After seeing heavy use during last year's balmy summer, the Daytona receives some mechanical attention over the winter.
Readers will recall that in my last update on life with the Daytona that a few mechanical issues had cropped up. As so happened, the car was due for a service anyway, so the day after returning from the Journées d’Automne event I took the car over to my Dad’s workshop for so that our mechanic Vince could begin a winter overhaul.
My original intention was that the service would take place and then Richard Tipper of Perfection Detailing would come down to give the car a thorough detail. However, on inspection Vince noticed that there was still large amounts of oil residue all over the engine bay from the failure of the power steering line, and suggested it might be better to get the car detailed first.
A few days later Richard obliged and provided his usual excellent service to clean off not just the oil but the 800 or so miles of road grime that had built up on the trip to France. The coat of wax that Richard had previously applied had stood up rather well to the trip but a second coat was still applied to make the bodywork really pop.
With the car now looking its best again Vince set to work on the mechanicals. On the last day of the Journées d’Automne the brakes had taken to grumbling and squealing a lot, and inspection revealed that the callipers could do with some refurbishment. In addition, the rear suspension bushes were heavily worn and needed to be replaced. This may partially explain the sometimes wayward handling the car was suffering from, particularly in wet conditions.

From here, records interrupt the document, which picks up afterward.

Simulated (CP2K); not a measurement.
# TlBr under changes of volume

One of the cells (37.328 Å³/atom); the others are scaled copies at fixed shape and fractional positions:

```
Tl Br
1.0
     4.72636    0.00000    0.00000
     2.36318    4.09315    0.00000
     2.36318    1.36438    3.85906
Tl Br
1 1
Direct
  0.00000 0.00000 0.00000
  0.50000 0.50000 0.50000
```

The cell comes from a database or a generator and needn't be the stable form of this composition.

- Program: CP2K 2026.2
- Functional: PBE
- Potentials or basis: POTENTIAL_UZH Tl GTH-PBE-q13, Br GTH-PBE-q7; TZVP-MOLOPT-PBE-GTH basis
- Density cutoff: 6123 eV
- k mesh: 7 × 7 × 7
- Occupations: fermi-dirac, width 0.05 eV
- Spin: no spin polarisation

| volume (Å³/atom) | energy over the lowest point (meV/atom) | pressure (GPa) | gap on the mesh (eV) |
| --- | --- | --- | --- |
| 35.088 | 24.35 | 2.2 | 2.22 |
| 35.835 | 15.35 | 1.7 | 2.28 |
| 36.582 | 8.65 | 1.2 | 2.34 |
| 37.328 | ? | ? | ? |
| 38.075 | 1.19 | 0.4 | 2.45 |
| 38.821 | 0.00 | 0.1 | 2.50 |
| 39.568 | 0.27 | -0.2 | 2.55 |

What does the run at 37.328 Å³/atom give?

Under the bonnet the usual fluids were changed and new spark plugs were installed. Rather than go for the usual NGK plugs, we've decided to try out some Denso Iridium plugs. These are supposed to give better ignition at a lower spark voltage and as a result reduce misfiring. Denso also claims slightly improved acceleration from using these plugs. I’ll see how they go over the summer and if they turn out not to work well with the Daytona I’ll switch back to the NGKs.
With all this done, the only thing left was to tune the sextet of Weber carburettors. However, as Vince was in the process of doing this he noticed that oil was weeping from the main oil pipe that threads a serpentine path from the dry sump oil tank all the way around the engine. Clearly this needed replacing as well, which turned out to be far from an easy job. The pipe had to be custom-fabricated, but at least it didn’t require the engine to be taken out, which would have been the case if the rear cam seal had failed. It still meant that the freshly replaced oil (all 15 litres of it!) had to once again be drained.
With the oil pipe replaced and the car properly tuned, Vince has given the car a test drive and is pleased with the results. Despite the bad weather that has left much of southern England flooded, I’ve managed to get a couple of short drives in and everything seems to working fine. With the new oil pipe in place the drip trays in the garage are now free of oil as well. This week the car was also put through the annual M.O.T. inspection which it passed with flying colours.
Meanwhile in the wider classic car world, prices of Daytonas have been steadily rising over the last few months. An example sold at the recent auctions in Scottsdale Arizona for over $600,000 and dealers are asking upwards of £470,000 for the very best examples. For the most part this is of little consequence to me as I have no plans to sell it, but since the car is insured on an agreed value basis I’ve had to up the agreed value three times in the last twelve months. I have to get an independent valuation done each time, so this is something of a pain.
The car has also made another appearance in the wider media. Keith Adams has moved from Octane magazine to working for Honest John Classics, and has written a new piece on Daytonas using our trip to Reims in 2012 as a basis. You can read the article here (the eagle eyed might spot that the engine bay picture is from another Daytona).
Rising values won’t stop me from driving the car though, and with the car newly refreshed I can’t wait to get it out on the road again.